Saturday, April 06, 2013

Apache Lucene - Brief Concept & Code Snippet

Searching ... a simple concept with a complex algorithms. That's how I see it. Always fascinated by the complexity and wanted to implement and use some sort of basic algorithms.
So I end using Apache's Lucene library to for search functionality. In this post I will walk through on some basic terminology/concept of this library along with small code snippets to initialize and make use of this library.

Lucene - it is text based search library. To built up an index source information could be anything a database, file system or web sites. You can feed in info from any source you like to index.
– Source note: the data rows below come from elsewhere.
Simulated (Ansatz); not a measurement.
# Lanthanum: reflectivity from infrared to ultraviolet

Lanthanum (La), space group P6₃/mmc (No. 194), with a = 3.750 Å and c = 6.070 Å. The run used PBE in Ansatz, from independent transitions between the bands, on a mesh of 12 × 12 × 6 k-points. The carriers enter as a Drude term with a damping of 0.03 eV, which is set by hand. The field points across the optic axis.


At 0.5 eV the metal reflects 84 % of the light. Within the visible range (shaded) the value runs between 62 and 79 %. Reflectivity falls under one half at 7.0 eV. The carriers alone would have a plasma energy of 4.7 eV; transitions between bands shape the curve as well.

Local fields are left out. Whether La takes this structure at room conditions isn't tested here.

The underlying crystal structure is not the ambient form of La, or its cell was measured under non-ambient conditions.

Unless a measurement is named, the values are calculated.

Data is indexed by Lucene using "Inverted Indexing" technique. That means it will "retrieves the pages related to a keyword instead of searching a pages for a keyword".

On Apache's website there are below two things are available for downloads
  • Lucene - It is an engine which can be used by programmers to customize searches.
  • Solr - It's a war file can be used by non-programmers. It can be directly deployed on tomcat, jetty or any web server.
Lucene Concepts
  • Document - It is unit of search/index. Just like a row when we fire sql queries.
  • Fields - A document is consist of one of more fields. Columns in a row.
  • Searching - It is done using "QueryParser" class
  • Queries - It has its own mini language. It does have ability to add weightage to fields, known as boosting.
  • Building Indexes - To build index lucene needs a directory on file system where information can be stored. While indexing records, we need to specify 
    • what all fields needs to be stored and 
    • what all fields needs to be indexed.
  • Directory - FSDirectory is the abstract class which points to the index directory. It has direct sub-classes. I have listed down below.
    • It is recommended to let lucene pick up implementation class based on environment.
    • SimpleFSDirectory - Poor for concurrent performace
    • NIOFSDirectory - Poor choice for windows
    • MMapDirectory - It has some issue with JRE bug.
    • RAMDirectory - It cannot handle huge indexes.
    • There are few more implementation classes provided by lucene which can be easily located in java docs provided by lucene
Coming to to coding part.
  • Index Directory
File idxFile = new File(INDEX_DIR); //e.g. /work/index/
Directory idxDir = FSDirectory.open(idxFile);
  • Prepare Analyzer
Map<String, Analyzer> map = new HashMap<String, Analyzer>(): //key, Analyzer pair
map.put(FILE_NAME, new StandardAnalyzer(Version.LUCENE_36));
Analyzer analyzer = new PerFieldAnalyzerWrapper(new StandardAnalyzer(Version.LUCENE_36), map);
  • Index Writer Configuration
Config = new IndexWriterConfig(Version.LUCENE_36, analyzer);
  • Index Writer
new IndexWriter(idxDir, config);
Before we go further let's take quick peek on Analyzer.
  • It builds up token streams.
  • A policy for extracting index terms from text.
  • Subclasses
    • PerFieldAnalyzerWrapper
    • ReusableAnalyzerBase
      • PatternAnalyzer
      • KeywordAnalyzer
      • PatternAnalyzer
Moving forward with code snippets to 
  • Create documents to be stored in index.
Field fPath = new Field(FULL_PATH, path, Field.Store.YES , Field.Index.toIndex(true, true, false));
document.add(fPath); // Add a field to document. Keep on multiple fields that needs to be stored.
  • Add document to index
indexWriter.addDocument(document);
Fine tune above process to build index. Once indexes ready, lets gear up for searching...
  • Initialize index directory
IndexReader ir = IndexReader.open(idxDir);
IndexSearcher searcher = new IndexSearcher(ir);
  • Prepare fields analyzers
Map map = new HashMap();
map.put(FILE_NAME, new StandardAnalyzer(Version.LUCENE_36));
Analyzer analyzer = new PerFieldAnalyzerWrapper(new StandardAnalyzer(Version.LUCENE_36), map);
  • Query Parser
QueryParser qp = new MultiFieldQueryParser(Version.LUCENE_36, new String[]{FILE_NAME, TITLE, ALBUM, ARTIST}, analyzer);// FILE_NAME, TITLE, ALBUM, ARTIST are the fields of Document used in my example
Query query = qp.parse(srchText); //pass in the search keyword
TopDocs res = searcher.search(query, 10);
  • Iterate through results
for(ScoreDoc sc:res.scoreDocs) {
Document doc = searcher.doc(sc.doc);
sc.doc //Gives Document ID
doc.getFieldable(FILE_NAME).stringValue(); // Read Field Value
}
Hope this helps implementation get rolling quickly. 
Thanks !!!